Complex Password Challenges
For passwords to be effective and serve their intended purpose, they must include characters, numbers, and symbols which in itself is a major problem. While creating complex password is easy, being able to remember such passwords is often difficult or impossible. Users who are frustrated with constantly resetting their forgotten passwords finally give in and create a simple password that they can remember and use across many systems which is welcome by hackers who are looking for easy ways to breach systems.
Using Passwords Across Multiple Systems
As mentioned, another problem is that people often reuse passwords across multiple websites and systems. Therefore, a data breach at one organization can have a ripple effect impacting security across other websites and social media platforms. People are often susceptible to phishing schemes whereby cyber criminals pose as legitimate organizations and institutions and ask users to provide them with log-in credentials.
Password cracking technology has also become more sophisticated allowing people to crack passwords quicker. In 20 years, the average length of a password is projected to increase by two characters, while computing power is expected to increase exponentially. Currently, 54% of passwords are only three to six characters in length, making them easy targets for cracking. This is driving the push to find alternative methods of authentication.
Too many people are using default or common passwords that were programmed into the device or application leaving them vulnerable to cybercriminals. For every twenty passwords, one is being shared with another person or multiple users. Retaining default passwords can jeopardize the cybersecurity of an entire organization or business.

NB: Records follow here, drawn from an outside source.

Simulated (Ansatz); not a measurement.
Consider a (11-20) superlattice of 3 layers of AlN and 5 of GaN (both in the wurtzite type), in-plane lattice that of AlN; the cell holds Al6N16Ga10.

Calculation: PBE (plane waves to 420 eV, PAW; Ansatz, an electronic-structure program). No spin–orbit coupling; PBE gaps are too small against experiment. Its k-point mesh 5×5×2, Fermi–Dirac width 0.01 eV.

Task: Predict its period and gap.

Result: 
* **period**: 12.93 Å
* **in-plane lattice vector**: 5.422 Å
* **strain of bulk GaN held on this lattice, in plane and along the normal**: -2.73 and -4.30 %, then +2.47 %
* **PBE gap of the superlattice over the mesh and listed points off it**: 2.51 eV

Additionally, while it is helpful that password expirations are becoming more common, people are often reverting their passwords to minor variations on previously used passwords. Therefore, it creates a false sense of security especially when there is a history of data breaches and people create slight changes to existing credentials.
What is the FIDO (Fast Identity Online) Standard?
The Fast Identity Online or FIDO standard is a joint development by the world’s leading technology companies which try to strengthen the security of systems, mobile devices and applications through strong password-less authentication. FIDO passwordless authentication allows users to leverage the standard to sign in to their platform or system without a username or password using an external security key or platform key built into a device. FIDO aims to replace the use of susceptible password for authentication with more secure biometric authentication reinforced by encryption.
The biometric systems that FIDO plans to utilize include fingerprints and facial recognition. This will be combined with second-factor and multi-factor authentication which will provide layers of verification which will be far more difficult to break. The integration of these two authentication alternatives will provide an easier and more secure way to identify authorized users.
How does FIDO Fast Identity Online Work?
When users become members of a platform, application, or system that uses FIDO, the system creates cryptographic keys, so that the private password remains on the device, while the public password is registered on the online platform or system. To verify one’s identity the user demonstrates that they have the private password through a challenge such as a mathematical verification.
The private password can only be entered if the user has unlocked the local device or the hardware of the device they are using. This can be done through voice, a secure PIN inserting a second-factor device or, a fingerprint. This process protects the user’s credentials and privacy, providing more security with minimally invasive techniques. The standard does not provide data that can be used by applications and platforms to track user activity. Biometric information is also never shared, remaining on the user’s local device.
Why Use FIDO Instead of Passwords
FIDO authentication standards are based on public-key cryptography which provides authentication that is more secure than passwords. Additionally, consumers and workplaces are gaining increased security without placing time barriers on the user experience. People are finding FIDO authentication standards easier to use while platforms and applications are easier to manage. It reduces the likelihood of accounts being hacked, and reduces the likelihood that a single data breach will affect multiple systems and organizations.
FIDO Alliance Members
The FIDO alliance members are comprised of technology leaders from around the world including the government, healthcare companies, telecommunications companies, and corporations. The alliance is driven by the mission to find alternatives to passwords and reduce reliance on their usage. These diverse partners work together to develop common standards, collaborate on establishing best practices for FIDO authentication, and generating global awareness of the benefits of adhering to FIDO standards. A full list of board-level members, sponsor level members, government members, and associate level members is available on the Fido Alliance’s website.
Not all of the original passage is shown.